Reusable Component System¶

Workspaces are composed from shared components that follow the same signal-based pattern:

Component	File	Purpose
`VSpectraViewer`	`v_spectra_viewer.py`	Matplotlib canvas for spectrum display, zoom/pan, peak/baseline interaction
`VFitModelBuilder`	`v_fit_model_builder.py`	X-correction, spectral range, baseline, peaks, fit controls
`VPeakTable`	`v_peak_table.py`	Editable table of peak parameters (center, FWHM, amplitude, bounds)
`VMapViewer`	`v_map_viewer.py`	Heatmap/wafer canvas with Z/X range sliders, mask, profile extraction
`VMapViewerDialog`	`v_map_viewer_dialog.py`	Detachable always-on-top window wrapping `VMapViewer`
`VGraph`	`v_graph.py`	Seaborn/Matplotlib graph widget supporting 10+ plot styles
`VDataFilter`	`v_data_filter.py`	Dynamic `pandas` `.query()` filter builder
`VFitResults`	`v_fit_results.py`	Color-coded fit results table
`VMVA`	`v_mva.py`	PCA/NMF controls and embedded plotting
`CustomizeGraphDialog`	`customize_graph_dialog.py`	Singleton dialog for graph annotation, legends, and axis customization

Persistence & Serialization¶

SPECTROview delegates all loading and saving operations to the unified WorkspaceIO class (workspace_io.py), which isolates IO logic from the ViewModels. Each workspace uses its own save/load format via WorkspaceIO:

Workspace	File Extension	Key Strategy
`Spectra`	`.spectra`	ZIP archive with metadata JSON, NPZ arrays per spectrum (v5+). Handled by `WorkspaceIO.save_spectra_workspace()`.
`Maps`	`.maps`	ZIP archive with metadata JSON, NPZ arrays, and pickled DataFrames (v5+). Handled by `WorkspaceIO.save_maps_workspace()`.
`Graphs`	`.graphs`	JSON with `gzip+hex` compressed DataFrames and `MGraph.save()` serialized plots.
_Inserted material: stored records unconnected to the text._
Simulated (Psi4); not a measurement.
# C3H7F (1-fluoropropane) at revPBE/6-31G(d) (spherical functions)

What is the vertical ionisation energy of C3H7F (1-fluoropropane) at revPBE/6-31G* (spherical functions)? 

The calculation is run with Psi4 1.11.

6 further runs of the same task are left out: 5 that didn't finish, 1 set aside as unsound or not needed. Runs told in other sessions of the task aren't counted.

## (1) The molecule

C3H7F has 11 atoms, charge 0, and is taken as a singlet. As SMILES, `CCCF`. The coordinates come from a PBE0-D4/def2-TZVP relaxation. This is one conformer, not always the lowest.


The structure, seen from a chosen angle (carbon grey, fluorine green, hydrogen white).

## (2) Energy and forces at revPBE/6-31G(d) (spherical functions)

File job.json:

Spectrum Serialization Flow¶

# Save (v4+): SpectraStore → ZIP archive (metadata.json + arrays.npz)
metadata = {
    "format_version": 5,
    "spectrums_meta": {
        "0": {
            "fname": "sample_001",
            "is_active": [True],
            "baseline_config": {...},
            "peak_params": [...],
            ...
        }
    }
}
arrays = {
    "x0_0": x0_array, # float64 axis
    "y0_0": y0_array  # float32 raw intensities
}

Threading Model¶

Long-running operations run on QThread subclasses to prevent UI freezing. All threads emit progress signals that the ViewModel relays to the View's progress bar:

Thread Class	Location	Purpose
`VBFthread`	`fit_engine/vbf_thread.py`	Batched fitting (primary engine)

Thread lifecycle:

ViewModel instantiates the thread and connects finished / progress signals.
Thread .start() — runs run() on a separate OS thread.
On completion, the finished signal triggers _on_fit_finished() in the ViewModel.
ViewModel emits result signals → View updates UI.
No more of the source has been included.